The repeated question of the week; “Is Edward Snowden a hero or are his actions treasonous?” Admittedly, each time I read another article on the subject, I find myself straddling the fence. As of yet, I still do not find his actions valiant nor do they rise to level of treason, as defined by our U.S. Constitution. In that case, he would have had to aid the enemy with whom the U.S. is at war. But he has not yet carried out his threat—so there is more to come.

Certainly, he crossed the line stepping away from the role as whistleblower. His stealing data from our National Security Agency to expose the extent of the government’s surveillance program came in the wake of honest reporting from the Associated Press and James Rosen, reporting similar events. I find it difficult to believe Snowden’s intent, as reported by Glenn Greenwald, a reporter at the Guardian, was that he did not intend to hurt the U.S. government but “shine light on it.” He did hurt our government. In a way, his actions could end up hurting each one of us. Certainly, he could have made a more courageous choice.

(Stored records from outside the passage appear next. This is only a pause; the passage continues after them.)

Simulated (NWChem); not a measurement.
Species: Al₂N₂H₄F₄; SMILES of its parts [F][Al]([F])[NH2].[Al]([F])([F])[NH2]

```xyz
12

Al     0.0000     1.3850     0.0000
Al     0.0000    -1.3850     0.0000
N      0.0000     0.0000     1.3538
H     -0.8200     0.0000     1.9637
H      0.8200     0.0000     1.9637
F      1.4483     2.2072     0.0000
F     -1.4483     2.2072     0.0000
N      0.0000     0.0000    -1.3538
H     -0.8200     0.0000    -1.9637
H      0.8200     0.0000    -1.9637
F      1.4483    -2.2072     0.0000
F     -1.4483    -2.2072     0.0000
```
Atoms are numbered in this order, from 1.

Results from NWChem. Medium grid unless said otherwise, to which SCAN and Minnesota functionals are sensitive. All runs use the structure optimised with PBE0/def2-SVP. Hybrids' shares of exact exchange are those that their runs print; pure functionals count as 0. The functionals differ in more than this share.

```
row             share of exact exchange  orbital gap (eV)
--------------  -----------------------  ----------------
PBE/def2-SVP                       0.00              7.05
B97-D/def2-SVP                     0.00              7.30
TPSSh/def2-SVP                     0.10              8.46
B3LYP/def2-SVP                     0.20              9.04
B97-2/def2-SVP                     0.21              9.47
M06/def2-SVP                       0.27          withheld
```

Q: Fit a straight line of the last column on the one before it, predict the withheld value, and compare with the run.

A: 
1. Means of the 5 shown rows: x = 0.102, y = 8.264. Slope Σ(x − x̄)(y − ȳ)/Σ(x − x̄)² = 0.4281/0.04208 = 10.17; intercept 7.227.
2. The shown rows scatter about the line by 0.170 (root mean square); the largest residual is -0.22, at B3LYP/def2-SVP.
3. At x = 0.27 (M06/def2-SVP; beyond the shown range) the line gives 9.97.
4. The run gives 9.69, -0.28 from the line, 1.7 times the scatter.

But no, Snowden purposely chose to insert himself in countries where we have precarious relationships. And while he continues to collect his minutes of fame, playing Catch Me If You Can, his more egregious act may not be his amateur sleuthing, but the irrevocable damage to our foreign affairs. Within the week, this average American citizen managed to embolden two world powers, China and Russia, to thumb their noses at America (well maybe not their thumbs). And I suspect he’s not finished, which also begs the question…is he really working alone? Julian Assange rings a bell?

The scandals coming out of Washington are sempiternal. I suspect in time this one will dissipate with the others. However, the greater issue is not Snowden, but the continual hacking of our national intelligence by the countries Snowden cozied up to. In the meantime, if it is important to attach a label to Edward Snowden, perhaps one might try using the word depraved.